He cornered the children outside school and fed them a pack of lies about me, reader tells agony aunt Coleen

Dear Coleen

A few years ago, I asked my (now) ex-husband to leave after reaching breaking point with his serial cheating.

He basically cheated throughout our entire marriage with several different women. I don’t know why I put up with it for so long, but I guess I felt guilt around our two children, who are now in their early teens.

The good news is, after the divorce I met a lovely man and we’re now married. He lives with us and my kids adore him, and he also has a daughter from his previous marriage who comes to stay most weekends.

It’s the family life I’ve always wanted and we’re happy.

Now, though, my ex is creating problems. The kids were never a priority for him – he’d see them when he felt a pang of guilt and it was usually last minute. Over the past couple of years, he’s probably seen them three times. He’s too busy managing his love life!

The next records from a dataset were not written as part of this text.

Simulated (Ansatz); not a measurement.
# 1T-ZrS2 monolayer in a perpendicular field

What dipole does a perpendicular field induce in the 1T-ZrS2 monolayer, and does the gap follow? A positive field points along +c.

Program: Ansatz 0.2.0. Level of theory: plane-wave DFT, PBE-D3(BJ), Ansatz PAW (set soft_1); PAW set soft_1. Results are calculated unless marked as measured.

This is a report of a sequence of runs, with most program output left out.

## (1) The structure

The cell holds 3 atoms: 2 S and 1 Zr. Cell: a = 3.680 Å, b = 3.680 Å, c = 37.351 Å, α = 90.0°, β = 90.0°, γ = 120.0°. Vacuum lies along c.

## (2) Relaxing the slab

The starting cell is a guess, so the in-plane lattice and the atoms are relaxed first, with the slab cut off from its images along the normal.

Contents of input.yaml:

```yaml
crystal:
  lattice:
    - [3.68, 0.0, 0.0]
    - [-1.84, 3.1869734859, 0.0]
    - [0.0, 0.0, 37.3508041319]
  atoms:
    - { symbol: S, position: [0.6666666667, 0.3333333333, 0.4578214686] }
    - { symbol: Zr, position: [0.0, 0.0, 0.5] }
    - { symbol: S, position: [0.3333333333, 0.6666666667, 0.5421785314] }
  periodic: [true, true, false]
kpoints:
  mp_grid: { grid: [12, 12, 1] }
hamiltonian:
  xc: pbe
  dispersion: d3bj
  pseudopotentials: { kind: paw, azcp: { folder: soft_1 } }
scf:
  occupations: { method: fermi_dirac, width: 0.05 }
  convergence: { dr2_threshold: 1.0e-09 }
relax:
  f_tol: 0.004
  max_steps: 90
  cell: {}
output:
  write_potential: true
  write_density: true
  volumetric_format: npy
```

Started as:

A couple of weeks ago, he showed up at the kids’ school at home time and told them a pack of lies about me preventing him from seeing them. They were upset and it took me a whole weekend of reassuring them that it wasn’t true.

I’m so mad with my ex, but I don’t want to rock the boat again and upset the kids. At the same time, I don’t want him dipping in and out of their lives causing chaos. What can I do?

Coleen says

This is a difficult line to walk because, ideally, you want to give your kids the opportunity to have a better relationship with their father. But you also need him to respect boundaries and to be consistent.

He shouldn’t have targeted the children in this way because they’re the ones who have ended up hurt and confused. That’s the message you have to get across to him – never to behave in a way that’s going to upset them.

If I were you, I’d call your ex or meet with him and tell him if he wants a good relationship with his children, then he needs to be consistent in his efforts. Visits need to be controlled and planned, and bad-mouthing each other is off the table. The thing is, your kids are older now and they’ll soon begin to ­understand he’s the one who’s been absent and you’re the one who’s been there for them.

Maybe things aren’t going so well in his life right now and he misses the kids, but doesn’t know how to repair the damage.

It will take time for him to rebuild his relationship with the children and the only way to do it is to keep showing up and not disappear again for huge amounts of time.

I know that encouraging this will feel risky for you and who knows if he’ll change his attitude, but I think it’s a better route than having him show up out of the blue and tell lies that upset the kids.

Maybe if you offer him a way back that can work for you all he’ll step up. Good luck.